Thread: could not read transaction log directory ...?

could not read transaction log directory ...?

From

Michael Brusser

Date:

07 May 2003, 15:30:18

Running some process on Postgres 7.3.2 I consistently end up with a crash.
This happens on Linux RedHat 6.2, kernel 2.2
Here's the fragment from the database log.
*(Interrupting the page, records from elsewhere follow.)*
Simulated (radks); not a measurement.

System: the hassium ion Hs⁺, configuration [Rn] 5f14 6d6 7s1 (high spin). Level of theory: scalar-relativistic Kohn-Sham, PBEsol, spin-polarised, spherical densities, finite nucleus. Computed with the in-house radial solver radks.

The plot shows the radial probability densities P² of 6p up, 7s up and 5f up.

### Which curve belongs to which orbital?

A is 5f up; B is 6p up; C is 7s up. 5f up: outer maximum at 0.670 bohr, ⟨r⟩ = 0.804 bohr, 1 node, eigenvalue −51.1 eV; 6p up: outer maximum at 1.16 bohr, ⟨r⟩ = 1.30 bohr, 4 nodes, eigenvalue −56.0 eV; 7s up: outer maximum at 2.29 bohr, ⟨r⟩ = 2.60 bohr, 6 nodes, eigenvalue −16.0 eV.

2003-05-07 14:38:48 LOG:  recycled transaction log file 0000000000000005
2003-05-07 14:48:56 LOG:  recycled transaction log file 0000000000000006
2003-05-07 15:04:10 LOG:  recycled transaction log file 0000000000000007
2003-05-07 15:04:10 PANIC:  could not read transaction log directory -
(<my_dir_path>/pg_xlog):Unknown error 523
 
2003-05-07 15:04:11 LOG:  server process (pid 449) was terminated by signal
6
2003-05-07 15:04:11 LOG:  terminating any other active server processes
2003-05-07 15:04:11 WARNING:  Message from PostgreSQL backend:       The Postmaster has informed me that some other
backend      died abnormally and possibly corrupted shared memory.       I have rolled back the current transaction and
am      going to terminate your database system connection and exit.       Please reconnect to the database system and
repeatyour query.
 
2003-05-07 15:04:11 WARNING:  Message from PostgreSQL backend:       The Postmaster has informed me that some other
backend      died abnormally and possibly corrupted shared memory.       I have rolled back the current transaction and
am      going to terminate your database system connection and exit.       Please reconnect to the database system and
repeatyour query.
 

The process is loading database with a large number of records,
it runs for about 20-30 minutes before it crashes.
Problem apparently originated in function MoveOfflineLogs (xlog.c)
At this point there are two files in the transaction log directory:
16777216 May  7 15:04 0000000000000008
16777216 May  7 14:55 0000000000000009

Does anyone have an idea why this could happen?

Thanks,
Mike.

Re: could not read transaction log directory ...?

From

Tom Lane

Date:

08 May 2003, 00:25:09

Michael Brusser <michael@synchronicity.com> writes:
> 2003-05-07 15:04:10 PANIC:  could not read transaction log directory -
>                            (<my_dir_path>/pg_xlog): Unknown error 523

Bizarre.  Can you dig around in your kernel sources and see what errno
523 might mean?
        regards, tom lane

Re: could not read transaction log directory ...?

From

Michael Brusser

Date:

08 May 2003, 09:02:25

From errno.h :
... ...
/* Defined for the NFSv3 protocol */
#define EBADHANDLE      521     /* Illegal NFS file handle */
#define ENOTSYNC        522     /* Update synchronization mismatch */
#define EBADCOOKIE      523     /* Cookie is stale */
... ...

"Cookie is stale" - ..? 
Should I consider some problems with the file server?
The strange thing is that process always crashes some 30 minutes
after start. Another point is that it works fine on another machine -
Red Hat 7.2 with 2.4.9 kernel.

I'm not sure what to make out of this.
Thanks,
Mike.


> -----Original Message-----
> From: Tom Lane [mailto:tgl@sss.pgh.pa.us]
> Sent: Thursday, May 08, 2003 12:25 AM
> To: michael@synchronicity.com
> Cc: pgsql-hackers@postgresql.org
> Subject: Re: [HACKERS] could not read transaction log directory ...?
> 
> 
> Michael Brusser <michael@synchronicity.com> writes:
> > 2003-05-07 15:04:10 PANIC:  could not read transaction log directory -
> >                            (<my_dir_path>/pg_xlog): Unknown error 523
> 
> Bizarre.  Can you dig around in your kernel sources and see what errno
> 523 might mean?
> 
>             regards, tom lane
>

Re: could not read transaction log directory ...?

From

Tom Lane

Date:

08 May 2003, 09:55:09

Michael Brusser <michael@synchronicity.com> writes:
> "Cookie is stale" - ..? 
> Should I consider some problems with the file server?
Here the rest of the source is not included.